Deposed govt started mobilising militarised forces well before protest turned violent: UN
Published :
Updated :
The ousted government started mobilising militarised forces even before the July-August 2024 protests turned violent, said the UN rights office (OHCHR) in its fact finding report on right violation and abuses last year in Bangladesh.
“Well before the protests generalized and related violent unrest erupted, government had already been deploying heavily armed paramilitary forces from RAB, BGB, and Ansar/VDP Battalions, with an apparent intention of militarising its response and using ever more lethal force,” it read.
The report said serious rights violations and abuses committed by security forces and armed Awami League supporters from July 15 to August 5 “stemmed from a calculated effort to retain power at all costs, by employing unlawful means to repress the protests”.
The Office of the High Commissioner for Human Rights (OHCHR) released on February 12 the report titled “Human Rights Violations and Abuses related to the Protests of July and August 2024 in Bangladesh”.
It said from the early days of July the then government and Awami League leadership considered that the protest movement had been “infiltrated” by its political opposition and understood that the protests could become a serious political threat to the unpopular government’s continued hold on power.
The report said several days before her “razakar remarks” the then Prime Minister Sheikh Hasina privately and publicly signalled that she would take a hard-line approach indifferent ways including by appointing the feared DGFI military intelligence agency as the interface with the student movement.
It said senior government officials and Awami League leaders publicly echoed the approach and started to delegitimize and intimidate the student protesters, “laying the ground for the violations that followed”.
The report said from mid-July the former government and the Awami League mobilised a continuously expanding circle of armed actors, who used increasingly violent means to suppress the protest movement through systematic serious human rights violations and abuses.
According to the report these actions resulted in hundreds of extrajudicial killings, injuries of thousands more and infliction of extensive arbitrary arrest and detention, torture and other forms of ill-treatment.
The OHCHR said the initial effort to suppress protests consisted of brutal attacks by armed Chhatra League activists against male and female students exercising their right of peaceful assembly on and around university premises while these attacks were orchestrated and incited by senior Awami League leaders and several government ministers.
It recounted that drawing on offensive terminology introduced by the then premier regarding the protesters the Chhatra League President publicly pledged that no ‘razakar will be on the streets’ from July 15, and he gave a ‘directive’ to Chhatra League and other party activists to deal with the student protesters.
“Obaidul Quader, Awami League’s second highest official and a senior government minister, reinforced the call for violence. Three other ministers made inciting statements branding the students as traitors and razakars who no longer had the right to protest,” the report read.

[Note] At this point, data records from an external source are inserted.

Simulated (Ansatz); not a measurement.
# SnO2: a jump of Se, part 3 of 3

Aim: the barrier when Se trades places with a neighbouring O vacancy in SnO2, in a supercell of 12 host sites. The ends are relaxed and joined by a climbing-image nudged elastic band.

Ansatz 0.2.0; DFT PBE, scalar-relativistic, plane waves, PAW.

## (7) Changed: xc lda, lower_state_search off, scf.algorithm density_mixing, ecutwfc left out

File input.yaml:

It said armed Awami League supporters continued to launch attacks on protesters, jointly or in alignment with the state security forces as the protests continued and in some cases parliament members and state officials led the attacks.
“While helicopters sought to intimidate protesters from above, the police and RAB on the ground used disproportionate force, especially by shooting military rifles and shotguns loaded with lethal ammunition at protesters who were often trying to block roads but did not present an imminent threat of death or serious injury.”
The report said as a result of the actions “many protesters felt compelled to defend themselves”.
“Some elements in the crowds also initiated unlawful violence targeting government buildings, transport infrastructure and police, to which the government responded with the indiscriminate and disproportionate use of firearms,” the OHCHR observed.